Or you can measure with sysbench;
http://www.mysqlperformanceblog.com/2006/05/03/group-commit-and-real-fsync/
goes over that but they don't have the syntax exacty right. Here's an
example that works:
:~/sysbench-0.4.8/bin/bin$ ./sysbench run --test=fileio
--file-fsync-freq=1 --file-num=1 --file-total-size=16384
--file-test-mode=rndwr
> But I still am looking for any evidence that there were any widely
> shipped SATA (or even IDE drives) that were at fault, as opposed to
> filesystem bugs and poor settings of defaults.
Alan Cox claims that until circa 2001, the ATA standard didn't require
implementing the cache flush call at all. See
http://www.kerneltraffic.org/kernel-traffic/kt20011015_137.html Since
firmware is expensive to write and manufacturers are generally lazy here,
I'd bet a lot of disks from that era were missing support for the call.
Next time I'd digging through my disk graveyard I'll try and find such a
disk. If he's correct that the standard changed around you wouldn't
expect any recent drive to not support the call.
I feel it's largely irrelevant that most drives handle things just fine
nowadays if you send them the correct flush commands, because there are so
manh other things that can make that system as a whole not work right.
Even if the flush call works most of the time, disk firmware is turning
increasibly into buggy software, and attempts to reduce how much of that
firmware you're actually using can be viewed as helpful.
This is why I usually suggest just turning the individual drive caches
off; the caveats for when they might work fine in this context are just
too numerous.
--
* Greg Smith gsm...@gregsmith.com http://www.gregsmith.com Baltimore, MD
--
Alright - I'll eat my words. Or mostly.
I still haven't found IDE drives that lie; but
if the testing I've done today, I'm starting to
think that:
1a) ext3 fsync() seems to lie badly.
1b) but ext3 can be tricked not to lie (but not
in the way you might think).
2a) md raid1 fsync() sometimes doesn't actually
sync
2b) I can't trick it not to.
3a) some IDE drives don't even pretend to support
letting you know when their cache is flushed
3b) but the kernel will happily tell you about
any such devices; as well as including md
raid ones.
In more detail. I tested on a number of systems
and disks including new (this year) and old (1997)
IDE drives; and EXT3 with and without the "barrier=1"
mount option.
First off - some IDE drives don't even support the
relatively recent ATA command that apparently lets
the software know when a cache flush is complete.

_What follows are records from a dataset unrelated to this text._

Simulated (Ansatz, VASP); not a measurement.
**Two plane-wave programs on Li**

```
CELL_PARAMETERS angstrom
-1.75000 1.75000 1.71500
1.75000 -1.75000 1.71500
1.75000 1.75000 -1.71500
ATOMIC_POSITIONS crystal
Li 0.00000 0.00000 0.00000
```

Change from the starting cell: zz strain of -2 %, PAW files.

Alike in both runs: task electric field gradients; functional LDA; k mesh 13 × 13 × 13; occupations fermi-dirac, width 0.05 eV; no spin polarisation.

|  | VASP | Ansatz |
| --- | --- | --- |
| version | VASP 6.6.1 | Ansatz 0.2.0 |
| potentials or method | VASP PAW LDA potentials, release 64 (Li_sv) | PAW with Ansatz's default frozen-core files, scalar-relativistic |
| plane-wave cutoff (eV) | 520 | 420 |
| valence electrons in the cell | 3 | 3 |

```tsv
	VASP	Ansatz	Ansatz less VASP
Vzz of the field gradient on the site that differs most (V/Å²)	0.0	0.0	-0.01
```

Apparently on those you will get messages in your
system logs:
%dmesg | grep 'disabling barriers'
JBD: barrier-based sync failed on md1 - disabling barriers
JBD: barrier-based sync failed on hda3 - disabling barriers
and
%hdparm -I /dev/hdf | grep FLUSH_CACHE_EXT
will not show you anything on those devices.
IMHO that's cool; and doesn't count as a lying IDE drive
since it didn't claim to support this.
Second of all - ext3 fsync() appears to me to
be *extremely* stupid. It only seems to correctly
do the correct flushing (and waiting) for a drive's
cache to be flushed when a file's inode has changed.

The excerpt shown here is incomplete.